Product Note
Understanding Logical Properties
Welcome to the first in an as-needed series of emails helping you to better understand just what’s possible with Mobility.
In this first issue, I want to expose the seemingly not well understood capability of Mobility to create logical properties or virtual fields.
I chose this topic because seemingly the feature is not well known; consequently, it took our teams’ longer than was necessary to resolve a customer support ticket.
Logical Properties
Logical properties allow us to execute arbitrary SQL statements in our SELECT queries so that we can create custom values or express physical values in custom formats which we can then display in our Mobility screens.
Case Study
AeroControlx - a Trimin customer – is required to periodically file reports with the FAA. The FAA insists on having dates in an unconventional format.
02 Feb 2024
The customer raised a ticket of how to format dates in this way for use on one PDF report.
Typically, Mobility allows the application developer to format dates using either short or long formats … but not in an arbitrary format.
And using long/short standard date formats doesn’t work here because it’s a global setting and that’s not what we want.
The solution is to use logical properties. Here we can create a custom format using a SQL expression for the date field that meets the customer’s needs.
TO_CHAR (date, ‘DD MON YYYY’)
The date column stores date/time as a SQL date object. We read this value and pass it to the TO_CHAR() function and specify that we want the date object expressed as a string with format DD MON YYYY … just as our customer wants!
If our date field was stored as a millisecond integer timestamp, we could deploy a variant of this strategy:
TO_CHAR (TO_TIMESTAMP(int_date / 1000), ‘DD MON YYYY’)
Logical properties, because they fall back on native SQL expressions, are very powerful ways to get custom values or formats into your Mobility application.

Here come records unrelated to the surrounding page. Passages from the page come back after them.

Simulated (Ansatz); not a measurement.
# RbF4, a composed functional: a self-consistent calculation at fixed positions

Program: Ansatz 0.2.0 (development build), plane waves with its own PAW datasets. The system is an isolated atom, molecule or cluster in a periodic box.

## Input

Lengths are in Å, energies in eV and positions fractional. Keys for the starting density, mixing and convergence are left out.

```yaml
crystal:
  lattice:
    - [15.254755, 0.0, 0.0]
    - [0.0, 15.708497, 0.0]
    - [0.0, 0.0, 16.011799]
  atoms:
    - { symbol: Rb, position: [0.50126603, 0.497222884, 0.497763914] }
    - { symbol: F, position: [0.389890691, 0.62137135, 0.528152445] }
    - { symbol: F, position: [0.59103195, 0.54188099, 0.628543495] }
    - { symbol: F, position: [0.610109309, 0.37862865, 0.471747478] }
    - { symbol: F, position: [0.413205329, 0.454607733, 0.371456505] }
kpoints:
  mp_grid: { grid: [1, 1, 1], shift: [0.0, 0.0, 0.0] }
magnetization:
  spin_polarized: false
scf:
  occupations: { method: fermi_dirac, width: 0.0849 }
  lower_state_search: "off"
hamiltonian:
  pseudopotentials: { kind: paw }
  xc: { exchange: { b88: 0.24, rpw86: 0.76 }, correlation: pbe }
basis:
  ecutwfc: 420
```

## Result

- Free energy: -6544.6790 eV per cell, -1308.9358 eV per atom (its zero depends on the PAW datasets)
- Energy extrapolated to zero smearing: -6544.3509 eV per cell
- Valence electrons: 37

Because they are SQL expressions, they support any SQL function so you can use them to:
- split strings
- concatenate strings
- use conditionals
- apply mathematical operations
- use static values or constants
- … and much more!
And because they are executed on the SQL server, they are generally very performant … but as always, be careful when using lookups on non-indexed columns!
A full reference of PostgreSQL query functions is here.
Logical properties are cool! Use them liberally to enrich your applications!